Book of Job Current Hot-Button Issues And Cultural Debates In Practice

Getting Biblical in Daily Life

Why Me?

At some point, every faith has to answer the question of why the righteous suffer. Why do good people die young? Why do generous people lose everything? Why do loving people encounter hate and loss? These are the Big Questions that Job is seeking to answer.

Religious or not, you know what this is all about. If you're part of a community that has certain rules, and these rules get you stuff—a pass into Heaven, free beer on Wednesdays, whatever—what happens when you follow the rules but still don't get anything? No one likes that.

Of course, in any faith that believes in a deity, you've got to incorporate the suffering of the righteous into your understanding of your God. When it comes to monotheistic faiths like Judaism and Christianity, attempts to solve this quandary of bad things/good people are called theodicies.

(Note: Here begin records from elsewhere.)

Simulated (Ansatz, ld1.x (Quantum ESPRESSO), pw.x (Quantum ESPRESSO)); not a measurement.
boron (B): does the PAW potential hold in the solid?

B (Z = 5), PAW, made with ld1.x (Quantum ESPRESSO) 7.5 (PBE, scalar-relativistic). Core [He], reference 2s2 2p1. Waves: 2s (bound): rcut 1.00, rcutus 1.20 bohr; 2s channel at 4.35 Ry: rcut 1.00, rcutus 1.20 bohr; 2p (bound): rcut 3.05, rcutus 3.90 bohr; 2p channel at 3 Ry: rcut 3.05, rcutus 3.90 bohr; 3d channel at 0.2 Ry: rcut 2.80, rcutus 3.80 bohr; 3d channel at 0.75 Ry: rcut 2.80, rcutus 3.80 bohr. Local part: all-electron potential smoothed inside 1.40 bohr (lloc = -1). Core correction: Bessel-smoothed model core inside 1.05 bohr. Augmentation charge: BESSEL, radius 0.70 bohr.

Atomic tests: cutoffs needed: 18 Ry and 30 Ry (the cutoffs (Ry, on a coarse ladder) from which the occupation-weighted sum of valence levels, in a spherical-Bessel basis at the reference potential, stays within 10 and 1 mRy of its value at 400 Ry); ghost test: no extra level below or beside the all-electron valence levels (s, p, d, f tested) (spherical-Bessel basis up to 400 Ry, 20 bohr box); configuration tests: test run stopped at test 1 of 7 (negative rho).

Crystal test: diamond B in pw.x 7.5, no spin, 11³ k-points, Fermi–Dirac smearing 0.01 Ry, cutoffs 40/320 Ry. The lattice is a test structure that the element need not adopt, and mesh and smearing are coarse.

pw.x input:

There are three things that people believe about God that seem to be irreconcilable with the Problem of Evil (it's capitalized because it's the official way people talk about this bad things/good people problem):

  • God is all-powerful (omnipotent). The problem: if he's all powerful, why doesn't he just stop bad things from happening?
  • God is all-knowing (omniscient). The problem: if he knows everything, then he knows when bad things go down and can't exactly plead ignorance.
  • God is all-good (benevolent). The problem: if he's such a good guy, then why would he let evil exist in his world at all?

Most theodicies operate by collapsing one of these three table-legs. So, there are a few stories in the Hebrew Bible where God doesn't hear or notice people's suffering (at first): this means that he's not totally omniscient, and he's officially off the hook for evil.

The Book of Job, in a nutshell, hotly objects that the concept of "benevolence" is even included in the discussion. It announces that the human idea of the "good"is woefully inadequate to understanding any of God's workings or plans. And we learn this because God screams as much at poor Job.

God, from the whirlwind in chapters 38-41, emphasizes his omnipotence and omniscience, while furiously rejecting the moral or ethical evaluation of his actions. The paraphrase: "Do you, oh puny mortal, know how the world works? Then where on earth (literally) do you get the nerve to judge my actions on some scale of good and evil?"

The Book of Job is the most famous theodicy in the Bible, bar none. And it works by contesting the premise of the question (like any good politician): why do bad things happen to good people? 

Answer: Who are you to call anything bad and good?

Are You There God? It's Us, Shmoop

Everyone has had the same questions as Job, and this story is able to depict a time when those questions were answered divinely. That's right—God would come right down and answer them.

But wait! Before you get too excited, remember that the moral of the story is that God is totally ungettable, ununderstandable, unknowable…you get the point. So the book of Job gives us a glimpse of what it would be like to be close to God (pretty impressive, that's for sure), and then just takes it all away.

Location, Location, Location

In the Protestant version of the Hebrew Bible, Job pops up right after Esther, a historical story of renewal and politics, and right before Psalms, a collection of poetry praising God's power. In fact, God's name is never mentioned in Esther and then Psalms is all God, all the time. Job is kind of the go-between between man and divine. Makes sense, right?

If you're reading the Bible cover to cover (which we know you are), then the Book of Job gives God some qualifications and street cred. Job essentially asks God to prove himself, and boy does he. But for anyone who's still questioning why we should sing the praises of a guy who punishes the righteous, Psalms comes in with the answer.